Touring Mr. Lincoln's House: Inside the home today (cont...)

By The Old House Web

One of the boys' toys is also in the sitting room: a stereoscope. Robert, Willie, and Tad would open the top to allow light into the box, would insert into the stereoscope a card which had two identical photographs side-by-side, and then would peer through the two holes in front. This arrangement would make the images in the photographs appear three dimensional, as if the boys could touch the objects in the photographs even though they could not.


The Lincolns used the foyer to greet visitors to the home. It was also the place where they hung their coats and hats, and where the main staircase led upstairs.


Family and friends of the Lincolns stayed in the guest room, including Robert. In 1859, Robert failed the Harvard College entrance exams, so his parents enrolled him at Phillips Exeter Academy. Here he spent one year preparing for the exams which he passed the following year, allowing him to enter Harvard, from which he was graduated in 1864.


Up to 1860, Abraham Lincoln was clean shaven. In 1860, he received a letter from a young girl - Grace Bedell - in Westfield, New York, who told him that he would gain far more votes with a beard. He took her advice and became the first American president in office with a beard.


This was Lincoln's bedroom from 1855 to 1861. When the Lincolns moved their sleeping quarters from the first floor to the second, they moved into separate bedrooms. Following the custom of the day, if the family's finances allowed, the husband and wife were given their own bedrooms. In fact, throughout the 1900s, most Presidents and First Ladies have had separate bedrooms in the White House - a tradition established in the 1800s.


For a time, Mary shared her room with her two youngest children, Willie and Tad. When Mary and Abraham shared a bedroom, they would have also shared it with Bobbie and Eddie as well. This was a common sleeping arrangement during this time. When the children were considered old enough, they received their own room. In Willie's and Tad's case, this meant moving across the hallway.

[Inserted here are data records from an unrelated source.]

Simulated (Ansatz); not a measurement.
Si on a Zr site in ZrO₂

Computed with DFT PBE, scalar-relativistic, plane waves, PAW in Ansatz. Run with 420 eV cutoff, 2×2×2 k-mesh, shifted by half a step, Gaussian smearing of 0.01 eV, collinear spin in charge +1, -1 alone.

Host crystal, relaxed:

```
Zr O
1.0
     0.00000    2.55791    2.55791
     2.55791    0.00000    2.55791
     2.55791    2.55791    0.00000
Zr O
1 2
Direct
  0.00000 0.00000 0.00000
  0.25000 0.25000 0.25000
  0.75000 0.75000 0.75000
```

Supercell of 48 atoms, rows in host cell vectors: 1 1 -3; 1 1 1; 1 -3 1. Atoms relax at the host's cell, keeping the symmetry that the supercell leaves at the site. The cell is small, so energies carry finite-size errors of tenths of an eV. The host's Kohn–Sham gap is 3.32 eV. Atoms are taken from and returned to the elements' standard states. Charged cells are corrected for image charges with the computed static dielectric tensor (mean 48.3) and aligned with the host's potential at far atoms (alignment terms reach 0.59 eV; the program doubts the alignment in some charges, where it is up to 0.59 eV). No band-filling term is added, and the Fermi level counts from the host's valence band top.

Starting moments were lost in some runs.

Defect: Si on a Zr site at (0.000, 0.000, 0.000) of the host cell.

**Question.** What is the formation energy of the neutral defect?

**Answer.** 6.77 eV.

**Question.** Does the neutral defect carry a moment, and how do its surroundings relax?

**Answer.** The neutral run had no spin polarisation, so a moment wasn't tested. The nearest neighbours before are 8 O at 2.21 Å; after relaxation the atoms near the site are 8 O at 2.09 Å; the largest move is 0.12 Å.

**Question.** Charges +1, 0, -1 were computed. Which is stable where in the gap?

Willie and Tad stayed in this room. Several toys are visible: a wooden horse, blocks, marbles, and hoops for hoop and stick. They do not have a stove though. So when it became cold, they would grab their blankets, cross the hall, and curl up before the stove in their father's or mother's room.


The back bedroom was used by a hired girl. While the Lincolns' laundress and cook returned to their homes at night, the hired girl would sleep here. Hired girls, often immigrants, were usually about fourteen or fifteen years old. The average wage was about a dollar fifty per week, plus room and board. Hired girls' chores included making fires, emptying chamber pots, cleaning lamps, and carrying water from the well and cistern.


The kitchen was the center of activity in the home. The Lincolns hosted many parties occasinally with 150 to 200 guests. The kitchen was often crowded with Mary, her hired girl, and the cook. Lincoln would help by milking the cow and fetching the wood, two duties he had performed since childhood.